Lynskey Helix OS review

Lynskey Helix OS review

Race-ready titanium

Our rating

4

8700.00

Robert Smith Photography

Published: November 29, 2011 at 8:00 am

Our review
Direct handling, fast, and beautiful. It's not a comfort-focused frame, though

The Helix OS (£4500 frameset only) is the flagship of Lynskey’s titanium range and features the distinct Helix tubeset: an ovalised square section tube manipulated into a spiral shape. Lynskey claims this adds a significant amount of stiffness over a standard tube, enabling the titanium to handle more forces and resist twisting.

The twisted tubing is also used in the seatstays, but helix tubes are just part of this thoroughly modern titanium frame, which features a BB30 internal bottom bracket and an oversized internal headset. Touches of the traditional frame builder’s art haven’t been lost to the pursuit of technology, as revealed by the machined cloverleaf dropouts and sculpted brake bridge and cable bosses.

The special edition three-colour painted frame here, complete with highly polished rear end and colour matched all-carbon Enve fork, adds a significant £1500 premium over the frame’s £3000 base price. That puts the Helix into very serious territory occupied by the likes of Colnago, Pinarello, Storck and Pegorretti. Simply put, to compete here the OS really needs to perform.

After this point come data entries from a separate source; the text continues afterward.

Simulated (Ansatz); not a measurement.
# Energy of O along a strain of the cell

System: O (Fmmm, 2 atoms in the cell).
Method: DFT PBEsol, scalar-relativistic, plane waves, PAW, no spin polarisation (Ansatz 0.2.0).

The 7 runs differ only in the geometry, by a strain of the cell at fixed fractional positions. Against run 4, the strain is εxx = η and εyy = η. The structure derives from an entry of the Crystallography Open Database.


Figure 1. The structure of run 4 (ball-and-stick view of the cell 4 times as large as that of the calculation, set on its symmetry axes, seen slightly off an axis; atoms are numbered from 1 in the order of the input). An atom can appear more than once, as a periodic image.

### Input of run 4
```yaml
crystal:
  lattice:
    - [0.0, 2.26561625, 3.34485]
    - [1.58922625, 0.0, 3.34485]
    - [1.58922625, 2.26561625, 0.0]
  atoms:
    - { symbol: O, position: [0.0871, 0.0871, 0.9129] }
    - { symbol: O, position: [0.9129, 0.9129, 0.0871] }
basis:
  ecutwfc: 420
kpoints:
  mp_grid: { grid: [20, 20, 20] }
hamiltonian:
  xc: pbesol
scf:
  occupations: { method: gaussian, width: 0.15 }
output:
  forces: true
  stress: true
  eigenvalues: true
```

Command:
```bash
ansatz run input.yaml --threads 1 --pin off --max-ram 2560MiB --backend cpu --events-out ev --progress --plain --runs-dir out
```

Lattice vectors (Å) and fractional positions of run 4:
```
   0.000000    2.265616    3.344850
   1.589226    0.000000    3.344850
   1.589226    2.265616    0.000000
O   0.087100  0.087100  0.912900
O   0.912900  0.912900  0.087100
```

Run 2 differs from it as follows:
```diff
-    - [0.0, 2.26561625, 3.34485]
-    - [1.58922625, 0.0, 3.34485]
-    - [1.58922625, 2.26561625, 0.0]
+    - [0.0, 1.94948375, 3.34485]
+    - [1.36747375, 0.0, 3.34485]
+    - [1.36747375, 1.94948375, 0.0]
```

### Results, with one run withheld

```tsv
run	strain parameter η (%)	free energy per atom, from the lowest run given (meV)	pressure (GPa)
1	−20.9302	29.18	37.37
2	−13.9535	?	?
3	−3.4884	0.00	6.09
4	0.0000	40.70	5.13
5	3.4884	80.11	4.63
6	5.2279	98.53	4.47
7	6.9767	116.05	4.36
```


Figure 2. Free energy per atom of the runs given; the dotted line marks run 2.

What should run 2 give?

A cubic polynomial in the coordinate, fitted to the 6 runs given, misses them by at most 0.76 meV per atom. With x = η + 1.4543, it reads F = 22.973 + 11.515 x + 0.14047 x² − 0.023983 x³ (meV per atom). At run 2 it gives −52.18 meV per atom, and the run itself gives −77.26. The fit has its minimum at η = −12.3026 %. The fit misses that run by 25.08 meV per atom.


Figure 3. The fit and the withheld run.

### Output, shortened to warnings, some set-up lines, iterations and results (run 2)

The design uses Lynskey’s Pro-series geometry. No compromises to comfort, this is out-and-out race-bred stuff. A short head-tube (181mm) on our Large test model, mated to a long top-tube (58.5cm) and an Enve seatpost with a 40mm offset, makes for a flat, long and fast position. And the OS really does like to go fast. The chassis has a real sharpness to it, responding instantaneously to acceleration and with nip-and-tuck handling that’s equal to any of the equivalent high-end carbon bikes we’ve tested. On descents the sharpness turns to stability; it has a point and shoot nature that’s hard to fault. A top level spec package also makes climbs a breeze, with only the limits of your power and the standard 53/39 chainset slowing you down.

That Lynskey has made a high performing race bike from titanium is impressive. What it doesn’t have is that comfort and resilient feel you get from less race-focused titanium bikes. Yes, it offers some reduction in road vibration, but the combination of a stiff frame and deep-section carbon wheels gives it a harder edge and one we felt after a few hours in the saddle.